Tuesday, July 06, 2010

How does one measure temperature outside the silicon range?

If only King Alfred had had better oven temperature measurement he need not have allowed the peasant woman’s cakes to burn. And even in 880 A.D. it would have been possible to make a thermocouple had he known how.

Thermocouples are very simple devices which can measure temperature over a very wide range.

If we have two conductors of different material joined at two points which are at different temperatures, there will be an emf (electromotive force) in the loop so formed–this emf is a function1 of the temperature difference and can be used to measure temperatures as high as 2300°C and as low as a few Kelvin. One junction is at the temperature to be measured and the other (often known as the "cold" junction, even if it is at a higher temperature than the one being measured) is at a reference temperature (in the past a mixture of ice and water was often used to provide a 0°C reference).

Two pieces of wire of different materials are simple and, usually, inexpensive2, so thermocouples are widely used. Where the reference will normally be within ±10°C of room temperature and accurate measurement is unnecessary, it is quite usual to use an uncompensated thermocouple for measurements. An example is the flame sensor in a boiler.

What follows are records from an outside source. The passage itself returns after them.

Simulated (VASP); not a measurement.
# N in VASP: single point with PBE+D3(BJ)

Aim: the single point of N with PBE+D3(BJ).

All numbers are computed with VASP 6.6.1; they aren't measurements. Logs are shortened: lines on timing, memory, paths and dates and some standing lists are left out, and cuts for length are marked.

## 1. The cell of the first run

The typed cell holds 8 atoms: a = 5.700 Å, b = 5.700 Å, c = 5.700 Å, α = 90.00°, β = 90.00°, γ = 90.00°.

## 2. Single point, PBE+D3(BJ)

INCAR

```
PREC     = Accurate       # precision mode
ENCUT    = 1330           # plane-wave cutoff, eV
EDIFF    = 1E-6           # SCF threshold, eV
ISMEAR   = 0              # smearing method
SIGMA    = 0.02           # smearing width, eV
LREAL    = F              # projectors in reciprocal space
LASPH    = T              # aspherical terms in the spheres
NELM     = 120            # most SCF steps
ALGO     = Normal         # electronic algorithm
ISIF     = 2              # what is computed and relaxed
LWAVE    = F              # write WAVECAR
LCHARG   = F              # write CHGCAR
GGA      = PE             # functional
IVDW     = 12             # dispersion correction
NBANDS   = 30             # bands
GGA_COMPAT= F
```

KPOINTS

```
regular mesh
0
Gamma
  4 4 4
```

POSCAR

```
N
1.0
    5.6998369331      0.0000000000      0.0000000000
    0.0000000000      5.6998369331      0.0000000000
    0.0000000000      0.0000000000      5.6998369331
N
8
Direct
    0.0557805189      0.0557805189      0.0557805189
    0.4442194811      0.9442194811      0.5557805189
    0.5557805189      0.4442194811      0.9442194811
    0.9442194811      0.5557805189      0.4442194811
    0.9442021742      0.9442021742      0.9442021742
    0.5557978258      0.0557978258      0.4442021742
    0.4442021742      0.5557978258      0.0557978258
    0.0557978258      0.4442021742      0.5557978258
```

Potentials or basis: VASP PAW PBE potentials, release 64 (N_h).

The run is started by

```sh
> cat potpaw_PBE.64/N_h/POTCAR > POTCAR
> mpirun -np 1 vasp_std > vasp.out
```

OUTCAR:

If reasonable accuracy is required, the cold junction must be held at a known reference temperature–which is inconvenient, as ice may be unavailable. But the cold junction need not be at a constant temperature as long as it is always known. The cold junction temperature, which is unlikely to be outside –55°C to +155°C, may be measured with a silicon sensor; we then use the emf and the cold junction temperature to calculate the "hot" junction temperature.

This "cold junction compensation" may be done by a digital controller, but it is quite possible to integrate the cold junction sensor, the thermocouple amplifier, and the compensation in a simple analog chip. The AD594/AD595 and AD8494/AD8495/AD8496/AD8497 are examples of such circuits; if King Alfred had had one the cakes would have been perfect.

1 The function is (approximately) a polynomial of 5th - 13th order, but for some thermocouples simple proportionality is adequate over some ranges.
2 Platinum (B, R & S) and chromel/gold-iron thermocouples are among the expensive exceptions to this.